Skip to content

Sinks

Sinks terminate a pipeline and materialize the result.

to_dataframe

to_dataframe(pipeline, chunksize: int | None = None) -> pd.DataFrame

Collects all rows into a pandas DataFrame.

  • chunksize=None (default): builds a list of dicts, then constructs the DataFrame. Simple but memory-intensive for large outputs.
  • chunksize=N: incrementally builds the DataFrame in chunks of N rows, then concatenates. Lower peak memory.
from crxml import CrystalXMLSource, RenameFields, to_dataframe

pipe = CrystalXMLSource("report.xml") | RenameFields({"f1": "name"})
df = to_dataframe(pipe, chunksize=10000)

to_csv

to_csv(pipeline, path: str | Path, **csv_writer_kwargs) -> None

Streams rows directly to CSV. Supports all csv.writer kwargs via **csv_writer_kwargs:

from crxml import CrystalXMLSource, to_csv

pipe = CrystalXMLSource("report.xml")
to_csv(pipe, "output.csv", delimiter=";", quoting=1)
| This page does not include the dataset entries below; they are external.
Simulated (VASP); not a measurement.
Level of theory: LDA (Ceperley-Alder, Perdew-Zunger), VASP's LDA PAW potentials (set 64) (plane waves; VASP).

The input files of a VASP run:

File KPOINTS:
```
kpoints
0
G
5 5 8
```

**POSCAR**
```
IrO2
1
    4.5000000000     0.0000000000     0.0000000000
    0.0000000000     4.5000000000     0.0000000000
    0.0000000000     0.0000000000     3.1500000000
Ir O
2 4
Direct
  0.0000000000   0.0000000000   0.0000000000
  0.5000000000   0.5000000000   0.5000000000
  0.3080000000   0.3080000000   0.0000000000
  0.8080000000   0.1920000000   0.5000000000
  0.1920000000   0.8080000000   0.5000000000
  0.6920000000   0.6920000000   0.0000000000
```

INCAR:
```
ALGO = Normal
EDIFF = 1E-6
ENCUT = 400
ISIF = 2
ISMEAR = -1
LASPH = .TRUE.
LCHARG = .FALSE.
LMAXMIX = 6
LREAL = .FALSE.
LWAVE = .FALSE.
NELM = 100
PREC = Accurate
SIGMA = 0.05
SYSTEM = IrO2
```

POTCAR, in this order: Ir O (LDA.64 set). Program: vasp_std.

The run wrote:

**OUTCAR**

The CSV is written incrementally as rows are produced. No intermediate list.

collect

collect(pipeline) -> list[dict]

Materializes the pipeline into a list of dicts. Useful for testing and debugging:

from crxml import CrystalXMLSource, collect

rows = collect(CrystalXMLSource("report.xml"))
assert len(rows) == 8306

XLSX via openpyxl

crxml does not have a built-in XLSX sink, but you can build one easily:

from openpyxl import Workbook
from crxml import CrystalXMLSource, collect

rows = collect(CrystalXMLSource("report.xml"))

wb = Workbook()
ws = wb.active
if rows:
    ws.append(list(rows[0].keys()))
    for row in rows:
        ws.append(list(row.values()))
wb.save("output.xlsx")

For large files, chunk the writes to avoid loading all rows into memory.